6/10
Both an erotic/exploitation movie and an artistic view of cloistered life
22 September 2006
Warning: Spoilers
This movie isn't sure where it belongs. In part it is a well-realized historical period picture based on a novel by Stendahl. The photography is very fine, as are the settings and costumes.

Then it's also a movie that exists for the many opportunities to show nuns and novices without clothing, often involved in some sort of sexual activity. A somewhat trite them runs through this level, something about the unnatural state of confinement and the irresistible need for pleasure that nuns must feel. So we see kissing and fondling and masturbation with a hand-carved dildo and several tasteful scenes of copulation with men. The corollary theme is that sexual deprivation in women produces either a grimly authoritarian repression—the abbess (Gabriela Giacobbe) who carries a cane with a concealed sword she uses to find contraband in the bedding—or madness, as in the case of the nun who is convinced Jesus has taken her to bed and whose rose-thorn wounds she represents as stigmata. Or in the case of one of the main characters, Sister Clara (Ligia Branice), who begins the story as a truly devout nun, but in the last twenty minutes she seeks out the handsome artist Rodrigo (Howard Ross) and has ecstatic sex in the convent courtyard, crying out phrases that mirror the devotional language she's used earlier as a mystical bride of Christ. Then, inexplicably, she is mad, exposing herself with defiant, mocking, leering words and laughter to the priest, and then she is dead of the same poison that killed the abbess, as is the other nun, Sister Martina (Loredano Martínez), who'd been having sex with the virile male helper Silva (Alessandro Partexano) and who gave the abbess the poison she thought was just opium useful for mellowing her out a little, and opened the door for her lover as well. The cardinal, Clara's uncle, arrives and prays for assistance in ensuring that no word of this business will go beyond the convent walls, and he flashes a wicked grin. The nun earlier shown in late pregnancy smiles a different smile as she nurses her newborn baby; it is typical of the contradictions of this movie that the abbess, so firmly opposed to all forms of carnality, is kind to the pregnant nun.

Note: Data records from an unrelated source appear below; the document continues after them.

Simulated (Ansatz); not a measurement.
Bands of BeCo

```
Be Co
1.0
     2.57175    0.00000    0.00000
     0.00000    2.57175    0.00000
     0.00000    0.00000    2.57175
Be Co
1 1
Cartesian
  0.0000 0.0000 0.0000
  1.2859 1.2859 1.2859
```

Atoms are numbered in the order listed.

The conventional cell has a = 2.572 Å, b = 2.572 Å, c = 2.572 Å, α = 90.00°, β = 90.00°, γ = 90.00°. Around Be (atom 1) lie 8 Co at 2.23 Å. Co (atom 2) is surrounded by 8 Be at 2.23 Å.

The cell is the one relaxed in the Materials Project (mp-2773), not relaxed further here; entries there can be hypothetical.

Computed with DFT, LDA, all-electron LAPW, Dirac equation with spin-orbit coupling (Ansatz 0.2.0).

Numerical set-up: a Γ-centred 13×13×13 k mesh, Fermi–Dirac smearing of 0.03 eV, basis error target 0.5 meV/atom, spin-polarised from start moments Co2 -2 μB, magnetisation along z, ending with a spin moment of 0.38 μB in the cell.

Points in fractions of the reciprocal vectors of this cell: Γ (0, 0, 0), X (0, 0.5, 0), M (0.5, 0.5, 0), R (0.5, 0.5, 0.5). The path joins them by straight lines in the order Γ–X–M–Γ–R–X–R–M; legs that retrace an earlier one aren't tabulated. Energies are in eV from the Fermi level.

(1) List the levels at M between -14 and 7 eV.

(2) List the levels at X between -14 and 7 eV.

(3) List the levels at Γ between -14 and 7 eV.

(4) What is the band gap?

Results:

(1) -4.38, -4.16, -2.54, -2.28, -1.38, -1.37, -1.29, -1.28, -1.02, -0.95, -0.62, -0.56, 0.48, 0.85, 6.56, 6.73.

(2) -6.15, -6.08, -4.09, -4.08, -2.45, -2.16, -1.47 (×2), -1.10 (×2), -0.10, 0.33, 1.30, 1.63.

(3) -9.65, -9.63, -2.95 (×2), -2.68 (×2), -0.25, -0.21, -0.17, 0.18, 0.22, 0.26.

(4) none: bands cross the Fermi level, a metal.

The third element derives from making the film a vehicle for Ligia Branice, who happened to be married to the director. She has a striking, tapered face, with wide-set eyes and a generous mouth. Somehow she manages to acquire more and more exaggeratedly sexy make-up as the movie progresses. Her range as an actor is limited, however. She does fine as a quiet, devout nun, but as a lover and a madwoman she grimaces and chews the scenery, as they say, looking a little like a slim female impersonator trying to mimic Sophia Loren at fever pitch. She's much better than she is in Blanche, but she's still the weakest part of the film.